For those of you who still haven't heard, in a surprising 2-1 ruling, the D.C. Circuit held that the Council on Environmental Quality had no legal authority to issue its regulations governing federal implementation of NEPA. Why was this ruling surprising? First, CEQ's NEPA rules had been in place for nearly 50 years with few questions about their validity—no one expected them to be invalidated in a case about air tours of National Parks in California. Second, neither party argued this point on appeal, so it was a shock to see the majority reach it.
Word of the decision, Marin Audubon Society v. FAA, spread quickly. Almost immediately, parties seized on the ruling to supplement arguments in pending litigation. The parties challenging the CEQ's final Phase 2 NEPA regulations, for instance, provided the court additional briefing on implications of the Marin ruling. The reply briefs in Seven County Infrastructure Coalition v. Eagle County—including the one we filed on behalf of petitioners—also refer to the decision. And anyone involved in a pending NEPA review needs to let the lead agencies know that there may be an issue relying on the CEQ's regulations.

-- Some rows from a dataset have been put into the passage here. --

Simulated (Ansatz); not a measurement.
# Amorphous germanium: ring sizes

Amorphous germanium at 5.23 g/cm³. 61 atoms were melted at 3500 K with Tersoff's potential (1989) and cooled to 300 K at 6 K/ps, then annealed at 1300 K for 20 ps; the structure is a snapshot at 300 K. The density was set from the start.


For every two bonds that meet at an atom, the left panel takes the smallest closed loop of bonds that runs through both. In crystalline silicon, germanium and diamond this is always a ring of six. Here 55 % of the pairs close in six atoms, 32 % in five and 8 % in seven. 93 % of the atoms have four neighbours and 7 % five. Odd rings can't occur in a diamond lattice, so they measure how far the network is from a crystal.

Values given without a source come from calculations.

The reality facing parties continuing to deal with NEPA, either during the environmental review process or while defending final documents in court, is complicated.
To start, it isn't clear whether the D.C. Circuit ruling will stand. Either the Marin Audubon Society or the Justice Department could file a petition for rehearing en banc at the end of December. If the full D.C. Circuit decides to revisit the decision, it could reverse. And, whether or not the D.C. Circuit takes another look (or is even asked to), the parties could seek U.S. Supreme Court review. But any such efforts in the Supreme Court would happen after the new Trump DOJ and CEQ is making litigation decisions.
In the meantime, we don't know how the new administration will manage the CEQ's NEPA regulations more generally. We see several options:
- Rescind and Revise the 2024 Phase 2 Rule – Prior to the Marin decision, this was the most likely scenario. The previous Trump administration issued its version of the regulations in 2020. It wouldn't have taken too much effort to recall that Federal Register notice and update that version of the regulations with the most recent NEPA amendments. But now? There are more choices for the new administration.
- Withdraw the 2024 Phase 2 Rule and Leave CEQ Out of the Mix – The new administration might decide that allowing each agency to devise its own rules would be preferable to CEQ doing anything. But this approach could allow too much flexibility. What's more, some important agencies, like the Federal Energy Regulatory Commission, don't have their own NEPA rules. So the new administration may decide that a government-wide set of rules implemented by CEQ might make things easier.
- Allow the Lower Courts to Take the Lead – Not only might the D.C. Circuit rethink the Marin ruling, but the North Dakota District Court will soon chime in on challenges to the Phase 2 Rule. The new administration's work could be done for it by the judicial branch. With so many environmental and natural resources issues on their agenda, it may be a viable strategy to let courts act first and then address any decisions that are not in concert with the new administration's priorities via statute or regulation.
- Advance Further Permitting/NEPA Reform in Congress – This is a likely scenario. While it may take time and effort (especially getting over a Senate filibuster), there could be bipartisan support for legislation consistent with pending proposals that seem unlikely to get a hearing in the lame duck session. The new administration may wish to see what comes out of Capitol Hill before it devotes resources to updating regulations.
- Wait for the Supreme Court Ruling in Seven County Infrastructure – The future of NEPA compliance also lies in the hands of the Supreme Court. After argument on December 10, a ruling in this potential watershed case will arrive no later than the end of June. Just like it could for Congress to act on NEPA and permitting reform, the administration could wait for guidance from the Court about the future NEPA compliance.
For now, a "wait and see" approach is best. But if you're in the middle of a NEPA review, don't presume the CEQ rules apply—look at agency rules and the amended provisions in NEPA itself. And if you're facing a challenge to a completed NEPA review, you may have to make some creative arguments, again focusing on the statute, not the CEQ rules.